Practicing Practicality

Practicing Practicality

Manila City Mayor Isko Moreno gestures his signature No. 1 sign after declaring his bid to run for president in a speech at a public school in the slum area near the place where he grew up in Tondo last September 22, 2021. (Photo courtesy by AP)

I would rather fail doing something than fail doing nothing.

— Manila mayor Francisco Domagoso

IF there is one thing I know about Manila Mayor Francisco Domagoso, or Isko Moreno, is that he is a very practical man.

That’s according to my view because in analyzing his rise from being a poor boy in Tondo to now presently Manila’s local chief executive, he has practically climbed his way to success by using his wits and learning from the past and the present.

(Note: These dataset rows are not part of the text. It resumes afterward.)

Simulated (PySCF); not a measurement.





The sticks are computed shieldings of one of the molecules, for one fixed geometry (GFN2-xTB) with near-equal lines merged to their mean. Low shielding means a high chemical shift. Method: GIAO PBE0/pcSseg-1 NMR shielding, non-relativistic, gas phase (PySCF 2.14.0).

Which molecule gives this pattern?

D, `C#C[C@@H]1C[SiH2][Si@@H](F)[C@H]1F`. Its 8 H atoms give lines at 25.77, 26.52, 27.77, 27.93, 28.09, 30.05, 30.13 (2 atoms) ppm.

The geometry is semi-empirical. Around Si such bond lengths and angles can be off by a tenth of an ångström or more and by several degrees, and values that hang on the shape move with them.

I first met our ‘rock star’ mayor in 1998 when he was just a councilman. I was then a member of the Manila City Hall Reporters’ Association (MACHRA) under the leadership of my colleague, Itchie Cabayan of People’s Journal, and covering city hall for Times Journal, the former flagship newspaper of the Philippine Journalists Incorporated (PJI), or Journal Group of Publications.

But it was after more than half a decade when I really got acquainted with Isko—the actor and the politician. I was close to then-vice mayor Danny Lacuna and when at one time I had some differences with the councilor, it was Danny who tried to patch things up between us. But that failed because young as he was, I felt Isko would not stoop down to someone like me who was a mere senior writer of PJI.

Again years past and I caught up with the councilman in 2007 when he was vice mayor of Manila under the leadership of the venerable mayor (and my mentor) Alfredo Siojo Lim. Lim took me under his wing as a consultant for media affairs in his administration and I considered then as my primary duty was to help the mayor in writing press releases and articles that advertised his good deeds and policies as Manila’s local chief executive.

Then one time that Mayor Lim was away on a trip to the United States, Isko was given the task to perform as acting mayor, and with that, I took it as my responsibility to write about the acting mayor’s deeds while Lim was away. Unfortunately, we again had a row—or more precisely, I had some misgivings from his staff who told me that the articles I wrote should first be approved before I could farm them out to the various media outlets covering city hall.

For me, that was an insult because I always considered a journalist being independent of the government’s control or from any politician at that.

And again years past and Isko and I once more met and he was now mayor of Manila. I again brushed elbows with him at the Kapihan sa Manila Bay hosted by our colleague Marichu Villanueva and held at my late friend Larry Cruz’s restaurant Café Adriatico. I actually waited for Isko to arrive and when he did arrive, welcomed him by saying sorry about the differences we’ve had in the past as an overture and show of respect. He smiled and merely said to forget them. But he did tell me to help him now that he was mayor. This again happened at the Kapihan sa Manila Hotel, where Isko again asked for support and even told me to visit him in his office in city hall.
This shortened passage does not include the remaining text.